Economic Indicators, Stock Market & Investment Reports

7.31.2008

Economy Grew In Second Quarter Amid Looming Recession

The real growth in the U.S. economy accelerated in the second quarter as the real gross domestic product (GDP) increased at a 1.9 percent annual rate, the Bureau of Economic Analysis (BEA) at the Commerce Department, reported on Thursday, July 31, 2008. The rate was up from 0.9 percent in the first quarter but less than economists were looking for. The economy was boosted by $75 billion in tax-rebate checks from Washington and big drop in imports. The crumbling housing market and by a huge drop in inventories held back the economy growth.

Government revisions showed the economy actually shrank in the final quarter of 2007 at a 0.2 percent annual rate before barely edging up at the start of this year. It was the first quarterly plunge for the GDP since the third quarter of 2001 amid the last official recession when GDP shrank at a 1.4 percent rate.

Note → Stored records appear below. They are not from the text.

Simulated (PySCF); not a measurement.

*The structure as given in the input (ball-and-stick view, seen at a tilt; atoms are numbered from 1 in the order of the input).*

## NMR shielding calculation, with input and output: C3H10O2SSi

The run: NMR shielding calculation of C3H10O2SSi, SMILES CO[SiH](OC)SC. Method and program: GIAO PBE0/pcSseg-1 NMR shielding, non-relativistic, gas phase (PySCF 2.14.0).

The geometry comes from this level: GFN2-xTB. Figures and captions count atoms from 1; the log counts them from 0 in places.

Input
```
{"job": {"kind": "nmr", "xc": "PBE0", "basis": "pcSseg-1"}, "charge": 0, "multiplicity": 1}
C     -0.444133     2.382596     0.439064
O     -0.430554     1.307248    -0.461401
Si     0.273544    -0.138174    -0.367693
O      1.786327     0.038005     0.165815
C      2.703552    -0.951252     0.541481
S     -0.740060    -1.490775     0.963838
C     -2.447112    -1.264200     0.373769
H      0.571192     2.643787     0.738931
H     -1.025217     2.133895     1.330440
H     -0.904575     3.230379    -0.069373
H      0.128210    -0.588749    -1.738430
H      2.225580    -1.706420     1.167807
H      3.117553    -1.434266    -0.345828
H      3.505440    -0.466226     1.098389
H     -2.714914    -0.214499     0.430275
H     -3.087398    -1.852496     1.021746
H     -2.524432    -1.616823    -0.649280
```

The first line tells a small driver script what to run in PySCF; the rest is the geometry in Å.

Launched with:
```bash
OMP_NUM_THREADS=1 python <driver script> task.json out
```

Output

Recession fear keeps looming as more job cuts are expected in coming months and Americans may cut back on spending. A growing number of analysts fear that the economy will slip into reverse again at the end of this year, as any effects of the tax rebates fade. There are also concerns exports could weaken as other countries' economies slow down and overseas demand weaken. A new poll the Pew Research Center released Thursday showed about three in four Americans think the economy is in a recession.


By the most common definition, the decline in GDP in the fourth quarter of 2007 was not the beginning of a recession? As a general rule, the economy is in recession when it shows two consecutive quarters of contraction. That didn't happen in the last recession in 2001, which was declared a recession by another reading pronounced by a panel of academics at the National Bureau of Economic Research committee (NBER committee), that usually comes well after the fact. The National Bureau of Economic Research’s Business Cycle Dating Committee, the nation’s arbiter of recessions, has enough latitude to make recession call. GDP is among five key indicators the committee follows to determine a recession, which it defines as “a significant decline in economic activity spread across the economy, lasting more than a few months.”

The department also issued benchmark revisions for the three-year period 2005-2007, which showed growth was weaker in each year than previously thought. GDP grew 2 percent in 2007 instead of 2.2 percent, 2.8 percent instead of 2.9 percent in 2006 and 2.9 percent rather than 3.1 percent in 2005.